The opinion of the court was delivered by: Ambrose, Chief District Judge


This case has a tortured, if not long, history. After more than six months of discovery, of Plaintiff's repeated formal and informal requests to extend discovery, of Motions to Compel and of Motions for Sanctions, Plaintiff Vicky A. Barrett ("Barrett") filed a Motion for Voluntary Dismissal pursuant to Rule 41(a)(2). See Docket No. [41]. Barrett asked that her claims be dismissed without prejudice so that she could pursue them in a second litigation. Detailing Barrett's complete failure to meaningfully participate in the discovery process or to take any action to advance her claims, and of the corresponding prejudice to the Defendants caused by Barrett's (or more accurately, her counsel's) behavior, I granted dismissal of the claims, but dismissed them with prejudice. See Docket No. [60].

The Order permitted Barrett to withdraw her Motion for Voluntary Dismissal, however, and proceed with a resolution of the case on the merits. Id., p. 11. I explained that, if Barrett exercised this option, I would proceed to consider a pending Motion to Compel Discovery and for Sanctions (Docket No. [38]) and two Motions for Summary Judgment. See Docket Nos. [50] and [55]. Barrett did then seek to withdraw her Rule 41(a)(2) Motion, which I granted. See Docket No. [62]. I did so fully expecting Barrett to prosecute her claims.

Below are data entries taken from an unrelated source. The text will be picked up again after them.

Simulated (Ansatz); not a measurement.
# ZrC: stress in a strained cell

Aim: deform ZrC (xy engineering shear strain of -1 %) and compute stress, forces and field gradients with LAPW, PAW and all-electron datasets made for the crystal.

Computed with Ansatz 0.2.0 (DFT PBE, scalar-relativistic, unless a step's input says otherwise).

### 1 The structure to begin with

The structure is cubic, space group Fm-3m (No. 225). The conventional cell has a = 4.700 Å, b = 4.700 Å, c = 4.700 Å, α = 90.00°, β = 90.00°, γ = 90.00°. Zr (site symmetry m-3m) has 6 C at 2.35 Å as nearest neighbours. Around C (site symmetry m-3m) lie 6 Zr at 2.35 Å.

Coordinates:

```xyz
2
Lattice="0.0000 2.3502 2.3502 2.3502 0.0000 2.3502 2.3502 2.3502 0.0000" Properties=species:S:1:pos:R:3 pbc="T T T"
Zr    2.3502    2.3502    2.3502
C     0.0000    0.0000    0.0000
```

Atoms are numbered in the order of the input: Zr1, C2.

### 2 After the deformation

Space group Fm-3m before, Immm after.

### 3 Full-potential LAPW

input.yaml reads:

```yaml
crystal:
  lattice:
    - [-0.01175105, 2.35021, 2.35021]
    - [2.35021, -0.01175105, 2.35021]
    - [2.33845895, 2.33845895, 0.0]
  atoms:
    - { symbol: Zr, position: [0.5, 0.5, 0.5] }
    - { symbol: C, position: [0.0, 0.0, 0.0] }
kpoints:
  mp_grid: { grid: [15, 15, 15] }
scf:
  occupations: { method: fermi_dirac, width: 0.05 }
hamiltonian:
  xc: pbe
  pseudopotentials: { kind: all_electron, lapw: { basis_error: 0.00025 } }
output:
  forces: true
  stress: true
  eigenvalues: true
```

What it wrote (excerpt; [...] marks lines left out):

Again, I have been proven wrong. For instance, though the Motion to Compel Discovery and For Sanctions sought the entire dismissal of the Complaint based upon Barrett's failure to adequately respond to repeated discovery requests, Barrett provided no substantive response. Admittedly, she did respond prior to this Court's having ruled on her Motion for Voluntary Dismissal. See Plaintiff's Response, Answer, and Memorandum of Law in Opposition to Defendants' Motion to Compel Discovery, Defendants' Motion for Sanctions, and Defendants' Opposition to Plaintiff's Motion for Voluntary Dismissal Under Rule 41(a)(2), Docket No. [48]. Significantly, in that response, Barrett did not disagree with the Defendant's characterization of her repeated failure to produce discovery responses. Rather, Barrett simply argued that, if her Complaint were dismissed pursuant to Rule 41(a)(2) without prejudice, there would be no outstanding discovery requests upon which to issue sanctions. Yet her Complaint has not been dismissed. Accordingly, the discovery requests are not moot. More than three weeks have passed since it became clear that the discovery requests were not moot. Yet even facing the possible dismissal of her claims as a sanction, Barrett did not file any supplemental substantive response to the Motion to Compel.

I also note that Barrett did not file any responses to the two pending Motions for Summary Judgment. She was given repeated notice that her responses were due on July 2, 2007 and that no extensions would be permitted. I am aware of case law in this Circuit which stands for the proposition that it is inappropriate for a district court to grant summary judgment in favor of a defendant simply because the plaintiff has failed to file a brief in opposition. See Finkle v. U.S. Dept. Of Labor, Civ. No. 5-5525, 2007 WL 1963163 at * 3 (D. N.J. June 29, 2007) (stating that "[a] movant is not entitled to summary judgment simply because the non-movant fails to oppose the motion."),citing, Anchorage Associates v. V.I. Bd. Of Tax Rev., 922 F.2d 168, 175 (3d Cir. 1990) and Spencer v. Eckman, Civ. No. 4-4974, 2006 WL 1997382 at * 5 (E.D. Pa. July 13, 2006) (stating that "[a]n unopposed motion for summary judgment may only be granted where the Court determines that summary judgment [is] 'appropriate' pursuant to Rule 56"), citing, Anchorage, 922 F.2d at 175.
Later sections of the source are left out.